Economy v. Environment Directly at Issue in Lifting of Drilling Ban
As oil continues to gush into the gulf — more bad news on that front today — a federal judge with financial ties to the oil drilling industry has issued an injunction lifting the federal government’s moratorium on deepwater drilling in the Gulf. The legal intricacies of the lifting of the ban, while interesting to law nerds, are in my view completely subservient to the values clash the court case raises. The judge made that clear in his order lifting the ban: “oil and gas production is quite simply elemental to Gulf communities.” The judge noted that almost 12,000 jobs are tied to deep water drilling, many of them at risk if deep water drilling is suspended.
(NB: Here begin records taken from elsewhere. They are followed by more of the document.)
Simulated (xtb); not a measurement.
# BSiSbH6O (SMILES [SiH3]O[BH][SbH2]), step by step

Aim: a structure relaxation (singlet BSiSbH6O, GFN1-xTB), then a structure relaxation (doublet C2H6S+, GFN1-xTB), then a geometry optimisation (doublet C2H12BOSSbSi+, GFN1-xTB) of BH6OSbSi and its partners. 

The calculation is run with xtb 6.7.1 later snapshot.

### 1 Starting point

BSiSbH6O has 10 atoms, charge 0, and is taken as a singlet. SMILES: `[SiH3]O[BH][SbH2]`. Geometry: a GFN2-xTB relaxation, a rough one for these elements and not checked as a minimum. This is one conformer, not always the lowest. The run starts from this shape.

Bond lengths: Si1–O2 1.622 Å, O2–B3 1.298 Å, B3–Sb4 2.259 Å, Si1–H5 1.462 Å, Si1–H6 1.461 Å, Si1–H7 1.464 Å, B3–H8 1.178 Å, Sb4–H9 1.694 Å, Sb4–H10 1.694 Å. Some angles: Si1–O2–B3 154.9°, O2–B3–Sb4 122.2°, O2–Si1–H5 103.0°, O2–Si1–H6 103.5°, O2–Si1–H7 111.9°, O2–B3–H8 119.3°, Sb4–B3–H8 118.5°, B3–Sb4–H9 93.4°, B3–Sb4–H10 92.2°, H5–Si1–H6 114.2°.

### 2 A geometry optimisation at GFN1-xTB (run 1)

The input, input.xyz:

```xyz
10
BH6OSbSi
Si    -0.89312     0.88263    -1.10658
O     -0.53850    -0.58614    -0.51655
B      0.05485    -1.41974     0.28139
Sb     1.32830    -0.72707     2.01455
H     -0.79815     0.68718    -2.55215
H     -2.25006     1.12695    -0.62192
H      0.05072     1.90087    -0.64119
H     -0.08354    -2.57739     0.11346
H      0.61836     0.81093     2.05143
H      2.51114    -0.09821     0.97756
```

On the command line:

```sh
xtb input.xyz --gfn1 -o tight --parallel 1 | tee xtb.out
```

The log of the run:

The Gulf spill is tragic on so many grounds. Obviously, the environmental harms — the polluting of vital and delicate wetlands, the killing of animals, the potential massive harm to underwater ecosystems — are almost beyond comprehension. Then there’s the economic loss to those dependent on the environmental resources of the Gulf — the fishermen and women, owners and employees of tourism-related businesses and so forth. But our heavy dependence on domestic oil sources creates an industry of businesses and employees whose livelihood comes from exploiting our thirst for oil, and abrupt changes to the status quo through the halting of deepwater drilling causes real economic hardship to them as well (harm that BP isn’t likely to be held accountable for). One of the compelling reasons to get started regulating greenhouse gas emissions is to provide a slow but predictable transition away from carbon intensive fuels. Waiting not only ups the costs but requires quicker and more painful cuts (and of course increases the political pressure to maintain the status quo). The judge may not ultimately have his way in lifting the drilling moratorium. Secretary Salazar has indicated he will issue a new order that provides more evidence of the need for a suspension of deep water drilling and the judge’s order is almost certainly going to be appealed. But his order highlights yet another tragedy of the Gulf spill, the economic losses the region is likely to experience from an abrupt end to a very risky business.